I remember hearing through magazines, conferences and seminars similar predictions, “95 percent of all mortgages will be originated through online mortgage companies.” The Internet was just becoming a phenomenal business tool and the possibilities seemed endless. As a not-so computer savvy individual, I felt intimidated by this and remember wondering what it would mean for my personal production and the direction of my company.

Well guess what? It didn’t happen. And the reason why is very simple. Mortgage financing has always been a relationship business. Even with the explosion of generation X, Y and Z buyers that are computer savvy—borrowers still want to feel connected with the individuals helping them make what may be the biggest purchase of their lives. This is where our profession comes in. Mortgage originators are the relationship center that ties homeowners to their dreams.

The foundation for any marketing strategy is developing a long-term relationship that will serve you in providing a continual stream of referrals. Take a look at every marketing effort you undertake and analyze it for its potential relationship strengths. Are you doing your best to provide exceptional service on every transaction so your reputation coincides with your marketing? Are your friends not only your referral sources (Realtors, builders, financial planners and such) but also those you have helped through the financing process?

I recently asked high-producing originators what one trait they felt contributed the most to their success. Many of the answers related to developing and maintaining relationships. One loan officer put it quite nicely when he stated his success came from, “An attitude of real interest in the client’s life, what they are doing, who they are, where they are going, what their goals in life are, how they feel about things—getting to know them as friends. When I show true interest and establish rapport then everything else is easy.” I will add here that this loan officer has an amazing long-term business based primarily on referrals.

During every aspect of your business there are opportunities to build relationships. From your prequalification contacts to borrowers, to Realtors to past clients whom you can develop relationships with that will pave the way to ask for and receive referrals. Let me give you a few simple ideas that can start you on the path to stronger relationships.

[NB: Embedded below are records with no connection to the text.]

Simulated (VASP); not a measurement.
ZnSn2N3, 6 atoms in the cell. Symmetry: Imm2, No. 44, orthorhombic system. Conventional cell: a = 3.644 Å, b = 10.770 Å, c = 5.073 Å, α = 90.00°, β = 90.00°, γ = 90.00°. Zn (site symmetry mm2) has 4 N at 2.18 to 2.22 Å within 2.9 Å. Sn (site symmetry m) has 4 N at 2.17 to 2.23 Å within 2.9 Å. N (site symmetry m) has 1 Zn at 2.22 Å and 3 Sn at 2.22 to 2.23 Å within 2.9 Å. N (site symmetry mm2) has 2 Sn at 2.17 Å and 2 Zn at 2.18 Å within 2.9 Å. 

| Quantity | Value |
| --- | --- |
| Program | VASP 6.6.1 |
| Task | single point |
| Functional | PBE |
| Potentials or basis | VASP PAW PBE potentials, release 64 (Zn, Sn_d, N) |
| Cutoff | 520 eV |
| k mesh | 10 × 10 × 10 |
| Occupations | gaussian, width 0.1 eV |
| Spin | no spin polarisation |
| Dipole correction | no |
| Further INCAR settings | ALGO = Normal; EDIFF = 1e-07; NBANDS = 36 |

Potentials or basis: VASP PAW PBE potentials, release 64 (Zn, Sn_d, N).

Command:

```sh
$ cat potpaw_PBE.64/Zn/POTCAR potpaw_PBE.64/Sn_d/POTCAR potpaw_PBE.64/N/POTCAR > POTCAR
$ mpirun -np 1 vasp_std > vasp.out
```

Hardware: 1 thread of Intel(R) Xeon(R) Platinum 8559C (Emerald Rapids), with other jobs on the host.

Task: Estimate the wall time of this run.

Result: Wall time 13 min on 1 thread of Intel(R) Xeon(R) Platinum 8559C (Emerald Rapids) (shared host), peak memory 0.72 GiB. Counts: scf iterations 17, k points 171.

Prequals–Your goal is to turn every prospect into a closed loan. This can be difficult when you are competing with other loan officers, especially when most of our initial contacts are by phone and e-mail. You must make a positive impression that will stand out from the competition. The feeling of trust that is developed during the initial conversations is many times the deciding factor for clients.

One of the best things you can do is show empathy and concern for the individual’s needs. Use what I call the five magic words; “tell me about your situation.” Granted, you are the loan professional and probably already know what is in their best interest, but give them the opportunity to fill you in on the surrounding details of why they are in this situation of purchasing a home, refinancing or taking out a home equity loan. Take the time to listen before you start offering your services and advice.

Borrowers–Many mortgage applicants (and not just first-time homebuyers) are confused about what happens between the times they sign the application package, and when the loan actually funds. This two to four week time period seems like a big black hole, where borrowers worry that something will go wrong or continually call to ask if everything is going, as it should. This is a drain on you and your staff and can be easily resolved with a simple system.

At application, give clients a flow chart diagramming the loan process from application to funding. Let them know that you will be e-mailing or phoning them when the appraisal is received, the file goes to underwriting and once the loan is approved. If you have a system in place with your staff, this will take a grand total of about five minutes to complete these items. You are developing security and trust, essential for long-term relationships.

Realtors–The time you put into developing relationships with Realtors can have an immense rate of return. Realtors are looking for loan officers who will help their business grow rather than just continually ask for referrals. Many Realtors have had the unfortunate experience of referring a client to a loan officer and then lost the buyer to a FSBO or another Realtor. Have a system in place that guarantees five marketing touches to each potential borrower. Explain to the Realtor that you plan to reinforce them as their Realtor as you do this. Through e-mails, phone calls, faxes and snail mail you will mention the Realtor and include their phone number and business card. This simple act reinforces your dedication to their business as well as your own.

Past Clients–You have worked hard to get a borrower from the infancy stages of prequalification to the final stages of closing. First, take the time at closing to let them know you have enjoyed the opportunity to serve them and would appreciate their referrals in return. Then, let them know that you will be keeping in touch and they are welcome to contact you if they have any question in the future. Each month, your past client database should receive some type of mailing from you. This can be as simple as a postcard or can be alternated with a newsletter or other informational piece.

On the anniversary date of each closing, place a phone call to past clients to maintain a positive relationship. I’ve heard quite low statistics regarding homeowners’ memory of their loan officer’s name. If past clients have consistently received something in the mail and then a phone call from you stating “happy anniversary” and asking if there are any concerns or questions regarding their mortgage, I sincerely doubt your name will be forgotten. Rather, they will probably remember to give you their brother-in-law’s name and number who needs a mortgage on his new home.

As a mortgage trainer and coach, I want each originator I work with to succeed, but I also know that a marketing idea alone will not increase anyone’s pipeline. That is why so many individuals start out in this business and quit within a year or two. It is also why the industry historically pays on commission. Think about it. You are truly paid for what you do. Succeeding in this business takes not only marketing and innovation to find new business but the commitment and tenacity to develop and strengthen relationships as well.